Construction to start on housing site for artists
“Construction will begin in earnest this month on the Working Artists Ventura project, a $57 million housing and studio development designed for artists and creative businesses in downtown Ventura. With a handful of other private developments delayed or at a standstill, some city leaders consider the artists project to be the most important local economic catalyst in a decade.”
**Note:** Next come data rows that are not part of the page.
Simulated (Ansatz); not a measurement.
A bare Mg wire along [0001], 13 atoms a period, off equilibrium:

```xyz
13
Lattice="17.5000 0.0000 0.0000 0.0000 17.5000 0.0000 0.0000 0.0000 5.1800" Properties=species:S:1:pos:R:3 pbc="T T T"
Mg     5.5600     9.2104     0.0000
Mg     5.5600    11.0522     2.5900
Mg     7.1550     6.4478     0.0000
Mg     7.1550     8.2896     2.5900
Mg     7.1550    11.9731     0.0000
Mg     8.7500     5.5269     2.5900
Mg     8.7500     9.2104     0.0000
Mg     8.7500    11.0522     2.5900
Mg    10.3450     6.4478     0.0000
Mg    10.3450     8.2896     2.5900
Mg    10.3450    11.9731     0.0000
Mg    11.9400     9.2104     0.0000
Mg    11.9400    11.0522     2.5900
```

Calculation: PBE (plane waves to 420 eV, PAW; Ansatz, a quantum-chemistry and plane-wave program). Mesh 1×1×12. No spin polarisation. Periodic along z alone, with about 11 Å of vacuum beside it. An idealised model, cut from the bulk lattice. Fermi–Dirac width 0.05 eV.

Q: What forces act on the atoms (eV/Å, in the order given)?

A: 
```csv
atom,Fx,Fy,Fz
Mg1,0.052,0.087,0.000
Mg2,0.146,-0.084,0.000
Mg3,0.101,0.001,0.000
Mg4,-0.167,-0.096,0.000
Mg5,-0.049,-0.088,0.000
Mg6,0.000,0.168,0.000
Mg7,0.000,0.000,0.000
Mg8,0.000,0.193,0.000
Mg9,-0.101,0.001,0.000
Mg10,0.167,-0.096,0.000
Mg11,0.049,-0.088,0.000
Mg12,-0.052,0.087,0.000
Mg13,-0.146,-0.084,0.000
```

Ventura County Star (CA), 2/9/2008
First Salinas arts congress strives to boost business, young minds
In California, “[a]bout 100 of Salinas’ most creative citizens met Thursday to help generate and shape a vigorous future for the city’s arts. The Sherwood Hall event was the first-ever Salinas Arts Congress. . . . Citizens’ ideas included: A city-wide arts festival; Displaying art in vacant downtown buildings; A grant writer to get money to promote the arts in Salinas; A cultural arts center; An arts effort that is ethnically diverse and open to all. Those and other goals added up to a blueprint for action, which will undergo refinement and planning at the next Salinas Arts Congress, set for March 17.”
The Californian (Salinas, CA), 2/7/2008
Giving the Arts More Room to Grow
“Cultural groups throughout the [Washington, D.C.] region are lining up for a new kind of casting call, hoping to be chosen by Arlington County to play a leading part in the county’s transformation from a suburban bedroom community to an artistic mecca. Arlington County recently finalized a deal with a Rosslyn developer that will allow it to offer the former Newseum rent-free for 10 years, presenting arts organizations with the prospect of getting a world-class performance space.”
Washington Post, 2/7/2008
Latino culture, heritage thrive in suburbs
“No longer isolated in pockets like southwest Detroit, the region’s Latinos are spreading, mirroring a nationwide trend of suburban growth among Hispanics. . . . The Latino population grew by about 4,500 people in Detroit from 2000 to 2006, a 9.5% increase, U.S. Census figures show. But in Detroit’s suburbs, it grew by nearly 23,000 people, a 32% increase.”